Well. Guess what yesterday was - Monday. As in MONDAY. As in the day of death for all candy corn, Cheez Doodles, and lack o' exercise in my world. Sigh. Why can't candy corn be considered a vegetable?? This is kind of the story of my eating life - binge on not-so-healthy food in unreasonable portions for months on end and then go drastic for a few days/weeks. The fact is, if I can go about three days eating r.e.a.l.l.y healthy, then my cravings for salty and sugary foods are greatly diminished. So, I'm trying to be super good, and so far, so good. I ran/walked two miles yesterday morning and did toning exercises tonight and have eaten very healthily the past two days. Lots of fresh fruits and veggies and water, water, water and green tea. Proud? Because I AM. I'll take my victories where I get them.

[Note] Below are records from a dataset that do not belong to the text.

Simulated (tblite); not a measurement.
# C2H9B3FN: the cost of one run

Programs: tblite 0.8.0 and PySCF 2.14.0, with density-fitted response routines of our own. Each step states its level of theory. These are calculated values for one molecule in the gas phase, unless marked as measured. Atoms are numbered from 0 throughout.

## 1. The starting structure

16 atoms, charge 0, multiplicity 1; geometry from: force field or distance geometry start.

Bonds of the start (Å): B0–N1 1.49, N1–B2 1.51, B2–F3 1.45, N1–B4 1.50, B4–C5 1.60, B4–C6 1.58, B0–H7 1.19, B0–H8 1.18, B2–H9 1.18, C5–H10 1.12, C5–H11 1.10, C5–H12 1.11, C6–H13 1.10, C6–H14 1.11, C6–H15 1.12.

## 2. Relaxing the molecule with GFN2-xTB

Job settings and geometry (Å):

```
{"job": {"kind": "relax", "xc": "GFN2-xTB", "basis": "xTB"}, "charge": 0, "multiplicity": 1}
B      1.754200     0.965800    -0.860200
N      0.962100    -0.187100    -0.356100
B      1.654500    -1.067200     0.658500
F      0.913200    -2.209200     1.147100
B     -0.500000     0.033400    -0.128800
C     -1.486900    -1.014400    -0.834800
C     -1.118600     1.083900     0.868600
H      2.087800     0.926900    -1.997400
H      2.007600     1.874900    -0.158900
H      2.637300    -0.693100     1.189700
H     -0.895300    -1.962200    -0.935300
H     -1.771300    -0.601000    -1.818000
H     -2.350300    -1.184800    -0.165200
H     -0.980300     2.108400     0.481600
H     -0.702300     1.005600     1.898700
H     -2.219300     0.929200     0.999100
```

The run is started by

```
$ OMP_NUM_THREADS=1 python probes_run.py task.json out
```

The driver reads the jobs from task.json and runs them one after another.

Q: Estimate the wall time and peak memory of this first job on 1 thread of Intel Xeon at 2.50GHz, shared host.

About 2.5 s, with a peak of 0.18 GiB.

Right now I have that early "diet" momentum, so not eating what I shouldn't isn't too hard. Only at this moment, I am also at my hardest time of the day: the "Snackie While I Watch TV or Read Time." And Bob and Jillian are not providing much motivation from all the way across my living room. If Su Su's not careful, I might be chewing on her tail in a minute.When I weighed myself yesterday, I was surprised that my weight was not higher than it was. BUT, several of my work pants still don't fit in the thighs. And while Ms. Adale at my work daycare was admiring my curvacious booty, I am OK with it having a smidge less spread. And heck, the truth is, I just feel better when I'm eating better and taking better care of myself. So how do I tend to fall off the wagon??
So, I'm really going to try to just take it one day at a time, and in the words of a dear friend of mine (hi Andrea!), give myself a whole lot of grace. And a whole lot less candy corn.
You go girlie. I struggle with this a lot too. Proud of you for your run/walk. We might need to find a 5k to do together some time. I wish I could do the Mistletoe this year, but that's my big conversion work weekend. : ( Love you!